“Mago Stronghold” is a magical (read gynocentric) word that engenders the power of the Great Goddess. Survived in written and oral texts as well as geographies, it, while disclosing the plot of magna-matricide (killing of the Great Mother) in patriarchal mytho-historiographies, re-enthrones the Great Goddess. The Mago Stronghold talk is an outcome of a deep listening to the Story of Mago, the Mago Clan, and Old Korea. Referring to the Primordial Land of the Great Goddess, Mago Stronghold stands as a time-proven locus wherein the cosmogonic myth of the Great Goddess is spun to the history of HER descendants. It is meant to answer our ultimate questions, who I am and why we are here. It summons the S/HE reality in which all is found.
“Mago” is the East Asian word for the Great Goddess and HER Clan. Mago was brought into existence through the work of cosmic music, Palryeo (Eight Tones). S/HE is the Creatrix and the Primordial Mother. S/HE is the Cause of Life. As the head of Nine Magos (the Mago Triad and their eight daughters), the pantheon of the Primordial Divine, S/HE has laid the foundation of the solar system and has HER descendants cultivate Earth (Mago Stronghold). S/HE, the First Being, bore two daughters parthenogenetically. HER two daughters gave birth to eight daughters in all parthenogenetically. Thus comes the name, the Triad Deity (Samsin), referring to Mago and HER two daughters, Gunghui and Sohui. S/HE (and HER two daughters) is the First Sex, prior to the diversification of sexes.
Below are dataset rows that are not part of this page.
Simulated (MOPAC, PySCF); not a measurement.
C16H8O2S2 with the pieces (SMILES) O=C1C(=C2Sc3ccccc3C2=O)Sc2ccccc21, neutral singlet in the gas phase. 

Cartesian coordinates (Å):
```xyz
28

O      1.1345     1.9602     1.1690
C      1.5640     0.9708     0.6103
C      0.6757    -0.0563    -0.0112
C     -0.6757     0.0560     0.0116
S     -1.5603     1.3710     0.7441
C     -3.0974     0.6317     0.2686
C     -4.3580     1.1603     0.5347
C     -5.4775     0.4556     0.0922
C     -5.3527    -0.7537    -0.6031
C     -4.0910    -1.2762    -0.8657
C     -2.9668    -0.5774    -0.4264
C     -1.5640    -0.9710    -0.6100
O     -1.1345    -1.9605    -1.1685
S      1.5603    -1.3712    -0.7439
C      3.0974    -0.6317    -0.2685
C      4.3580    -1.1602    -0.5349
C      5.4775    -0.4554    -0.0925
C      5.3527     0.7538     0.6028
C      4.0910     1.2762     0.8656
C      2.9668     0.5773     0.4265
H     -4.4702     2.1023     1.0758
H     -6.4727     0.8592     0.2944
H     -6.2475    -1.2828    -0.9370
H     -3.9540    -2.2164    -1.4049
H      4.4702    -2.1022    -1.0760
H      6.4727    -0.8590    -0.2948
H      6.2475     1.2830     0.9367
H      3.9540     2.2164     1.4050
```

The Mago Triad and their eight daughters comprise the Nine Magos (Gurang), the Primordial Divine. Nine Magos are distinguished from HER forthcoming descendants (demi-gods and humans) in the sense that they are the Cosmic Goddesses prior to the establishment of the Earth. Mago sends HER eight daughters to other planets in the solar system to oversee the cosmic music. Eight Magos gave birth to twenty-four Goddesses and Gods in all, demi-gods or human ancestors. The male enters the Scene. Mago assigns demi-gods and humans to the task of generating acoustic resonance of the Earth in harmony with the cosmic music.
The Great Goddess is at the center of the Magoist cosmology. S/HE is the marker of the three cosmic periods, Former Heaven, Mago’s World, and Latter Heaven. S/HE was born in Former Heaven and established the primordial pantheon of Nine Magos in the cosmic period of Mago’s World, which is the realm of the Mago Divine. S/HE reads the movement of cosmic music and initiates HER cosmogonic work accordingly, which opens the cosmic period of Latter Heaven.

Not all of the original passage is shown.